Container Reset by HA during concurrent execs..

Open malikkal opened this issue 7 years ago • 1 comments

VIC Engine - v1.4.1 / vSphere 6.0 u3e

User statement: As a customer of VIC, we would like to have concurrent execs work reliably..

Issue Description: There have been various issues with exec that was improved considerably with 1.4.1; however, this one is a new variant...

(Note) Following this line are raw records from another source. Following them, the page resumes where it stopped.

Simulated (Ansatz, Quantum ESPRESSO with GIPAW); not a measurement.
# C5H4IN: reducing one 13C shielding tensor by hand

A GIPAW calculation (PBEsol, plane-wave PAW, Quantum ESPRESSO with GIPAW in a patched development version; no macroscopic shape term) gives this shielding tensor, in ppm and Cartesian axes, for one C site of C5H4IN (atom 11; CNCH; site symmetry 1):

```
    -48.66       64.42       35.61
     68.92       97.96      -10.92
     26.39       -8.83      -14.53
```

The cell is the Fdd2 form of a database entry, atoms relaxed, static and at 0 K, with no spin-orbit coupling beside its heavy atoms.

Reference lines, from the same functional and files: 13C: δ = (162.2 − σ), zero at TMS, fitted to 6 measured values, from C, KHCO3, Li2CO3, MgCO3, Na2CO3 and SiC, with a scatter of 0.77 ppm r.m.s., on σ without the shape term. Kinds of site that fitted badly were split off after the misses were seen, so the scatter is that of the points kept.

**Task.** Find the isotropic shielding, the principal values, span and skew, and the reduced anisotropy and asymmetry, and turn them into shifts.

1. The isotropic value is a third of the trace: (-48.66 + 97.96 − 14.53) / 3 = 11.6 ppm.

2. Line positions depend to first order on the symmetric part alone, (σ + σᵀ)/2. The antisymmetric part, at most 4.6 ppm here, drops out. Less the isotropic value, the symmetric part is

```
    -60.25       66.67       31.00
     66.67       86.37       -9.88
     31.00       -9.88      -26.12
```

Concurrent execs probably made HA think that cVM has probably hung and was promptly reset.
fdm logs suggested it was a genuine restart due to vmtools hearbeat miss.
issue was resolved in the interim by reducing the number of concurrent execs.

Aug 09 '18 12:08 malikkal

Item of interest while looking at the container tether log:

+ echo 'switching to the new mount'
switching to the new mount
+ systemctl switch-root /mnt/containerfs /.tether/tether
+ echo 'switched to the new mount'
switched to the new mount
+ systemctl poweroff

The code performs a systemctl switch-root but we still see the commands after it executed (althoug the power off does not take effect). This did not used to be the case suggesting that systemctl switch-root behaviour has changed. While it does not seem to be misbehaving currently we should ensure that there's no significant code executed after the switch-root.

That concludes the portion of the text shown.